Challenging the challenges

Judicial review is not meant to happen: officials make decisions because the law says they can, so the law only has a place in enforcing those decisions. Judicial review is there to restrain an official from acting outside his authority. The problem is how to determine the ends of authority, and with judges adding their own conditions on that authority as an excuse to interfere.

The judicial review procedure is not there to second-guess an administrative decision and it is not an appeal against a decision., but in the popular imagination judicial review is becoming just that, and the popular imagination has a tendency to coalesce into expectation, and expectation presses upon the law and affects a judge’s willingness to concede. A corrective is needed.

I like the old forms of writ for their exotic names; the Writ of Certiorari, to quash an action, a Mandamus to compel action, a Prohibition (less exotic) and the one we lost at some point, the Quo Warranto, asking “By what authority…?” They come from the days of petty courts and corporations that needed restraint when they exceeded their rights. Now renamed, those writs hover over the shoulder of every public body trying to get on with its job.

The principle is meant to be that decision-makers make decisions and judges only keep them within their authority – the judge does not rule on the wisdom or benevolence of a decision. I have since this post was first published contributed to a guide for this site, but it is a moving scene: every so often one judge will reassert firmly the principle of non-interference, then another judge will ignore that and blatantly step into the decision-maker’s chair.

When given an excuse to interfere, some judges will grasp that power for all it is worth, and through use and abuse, the precedent grows up for more intervention.

A big leap was taken in the GCHQ union case in 1986: here for the first time the House of Lords was willing to apply judicial review to an exercise of the Royal Prerogative, which is astounding: it would be quite within the purpose of judicial review to define the limits of the Royal Prerogative and to restrain an act that goes outside it (the Court of King’s Bench was doing that from King James’s time at least) but the Royal Prerogative is not a delegated power with defined purposes and preconditions – it is the remaining sovereign, arbitrary authority of the Crown – and so it cannot be judged on Wednesbury principles like some local council’s licensing function. The review in the CCHQ case failed, but it opened the door and blew a wide hole in the principles that are meant to justify the power of judicial review. We are seeing this in the Supreme Court this week.

The Supreme Court was created to be the final arbitrator on the applicable law at the highest level of commercial contract disputes and grave criminal appeals. At least half its workload at any given time though is wasted in challenges to administrative decisions. The number of asylum and immigration cases alone is staggering – these should never be judicial matters in the first place, let alone take up the time of the highest court in the land. It brings the judicial arm into a place it should not be and poisons expectations and the court’s approach.

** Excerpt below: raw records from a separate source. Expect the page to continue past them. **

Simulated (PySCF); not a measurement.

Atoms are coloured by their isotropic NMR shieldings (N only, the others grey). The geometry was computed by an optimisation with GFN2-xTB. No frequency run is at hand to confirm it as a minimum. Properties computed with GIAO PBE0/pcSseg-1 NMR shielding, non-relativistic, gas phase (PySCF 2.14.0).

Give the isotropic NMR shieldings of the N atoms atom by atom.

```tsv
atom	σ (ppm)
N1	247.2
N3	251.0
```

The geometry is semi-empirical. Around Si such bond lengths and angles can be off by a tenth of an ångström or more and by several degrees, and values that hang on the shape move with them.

To correct this drift? Parliament in principally to blame, from badly worded statutes, and so when there is a parliament again, not this pointless, zombie, parliament we have at present, then it could take a hand. All those Acts of Parliament which grant powers subject to worried conditions, provisos and procedures must be straightened out, which will be a long task. Better education of civil servants which draft the daft Bills would help too. The biggest impact could come from changing the laws on immigration and asylum, to grant absolute authority to the Home Secretary so that her decisions cannot be challenged: it would free the courts up at a stroke.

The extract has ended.